The National Development Bank PLC (NDB) group, a leading project lender in the country, saw its performance being negatively affected by the rising interest rates as the loan growth slowed significantly while the margins remained stubbornly lower as the low-cost fund base narrowed.
According to the interim results filed with the Colombo Stock Exchange, the banking group reported earnings of Rs.726.1 million or Rs.4.40 a share, down 42 percent on year.
The rise in net interest income (NII) was only 10.5 percent year-on-year (YoY) to Rs.2.3 billion as the interest expense rose much faster than its corresponding income as the bank responded late to the rising interest rates and waited before it re-priced its Rs.234 billion loan book, last year.
The net fee and commission income also slid by 15 percent YoY to Rs.803.4 million, which the bank attributed to the “lesser than anticipated capital market activities during the year”.
NDB’s capital market cluster contributes a sizable share to the group. The segmental analysis showed the group’s capital market operations suffering a massive set back as its operating profits fell 45 percent to Rs.402.3 million.
Meanwhile, for the financial year ended December 31, 2016, the banking group reported earnings of Rs.16.29 a share or Rs.2.7 billion, a decline of 24 percent YoY. The bank on a standalone basis expanded its loans and receivables by a modest 8.7 percent or Rs.18.7 billion, bulk of which were driven by the infrastructure-related project lending, the bank said in an earnings release.

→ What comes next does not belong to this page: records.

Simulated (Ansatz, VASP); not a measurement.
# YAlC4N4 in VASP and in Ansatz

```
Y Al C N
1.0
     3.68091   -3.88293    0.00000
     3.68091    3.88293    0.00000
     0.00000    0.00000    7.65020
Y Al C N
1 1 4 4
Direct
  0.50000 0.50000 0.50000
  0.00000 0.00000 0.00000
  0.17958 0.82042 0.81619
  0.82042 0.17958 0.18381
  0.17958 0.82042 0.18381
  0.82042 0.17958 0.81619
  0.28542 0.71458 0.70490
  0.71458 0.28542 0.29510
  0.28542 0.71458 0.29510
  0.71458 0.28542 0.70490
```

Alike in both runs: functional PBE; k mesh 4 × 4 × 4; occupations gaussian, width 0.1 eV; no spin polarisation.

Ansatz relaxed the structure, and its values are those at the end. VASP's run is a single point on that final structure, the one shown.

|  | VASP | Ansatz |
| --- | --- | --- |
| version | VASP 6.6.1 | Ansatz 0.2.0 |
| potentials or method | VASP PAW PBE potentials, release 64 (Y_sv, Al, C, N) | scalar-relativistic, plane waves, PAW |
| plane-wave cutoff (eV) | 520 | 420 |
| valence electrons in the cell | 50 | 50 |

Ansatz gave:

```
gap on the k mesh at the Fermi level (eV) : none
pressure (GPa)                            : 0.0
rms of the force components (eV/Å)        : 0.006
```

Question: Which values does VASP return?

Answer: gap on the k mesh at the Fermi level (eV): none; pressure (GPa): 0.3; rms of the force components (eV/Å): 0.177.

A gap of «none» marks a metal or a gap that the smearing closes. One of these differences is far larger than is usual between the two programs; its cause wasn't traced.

This makes difficult for the bank to fetch higher margins as such lending generally is disbursed at low interest rates.
The deposits grew by 10.2 percent or Rs.19 billion to Rs.203.9 billion but the low-cost deposits, current and savings account (CASA) ratio declined to 22 percent. Falling CASA is a common issue faced by the entire banking sector as the savings deposits shifted to time deposits seeking higher returns when the interest rates started to rise. The net interest margin stood at 2.64 percent, little changed from 2.63 percent a YoY, about 80 basis points less than the industry average. NDB now has a new Chief Executive Dimantha Seneviratne, who took the reins just under two months ago. Seneviratne is largely credited for turning around Pan Asia Bank, a mid-sized listed bank, before he joined NDB. Meanwhile, during the year, specific provisions on bad loans rose sharply by 96 percent to Rs.1.1 billion due to one off provisions for few customers.
Also, NDB said infusing fresh capital is a key strategic priority during 2017 to prepare for higher capital requirements under BASEL III accord and also to support growth. The bank’s Tier I and Tier II capital adequacy ratios stood at 9.31 percent and 12.95 percent, respectively. In December 2016, Standard and Poor’s downgraded NDB to ‘B’ from ‘B+’ with a Stable outlook, based on weaker capital.
The controversial primary dealer, Perpetual Treasuries, has increased the stake in NDB during 4Q16 to 7,352,180 shares or 4.45 percent of bank from 6,153,686 shares as at September 30, 2016 being the seventh largest shareholder. The government held slightly above 30 percent stake in NDB through Bank of Ceylon, the Employees’ Provident Fund and Sri Lanka Insurance Corporation.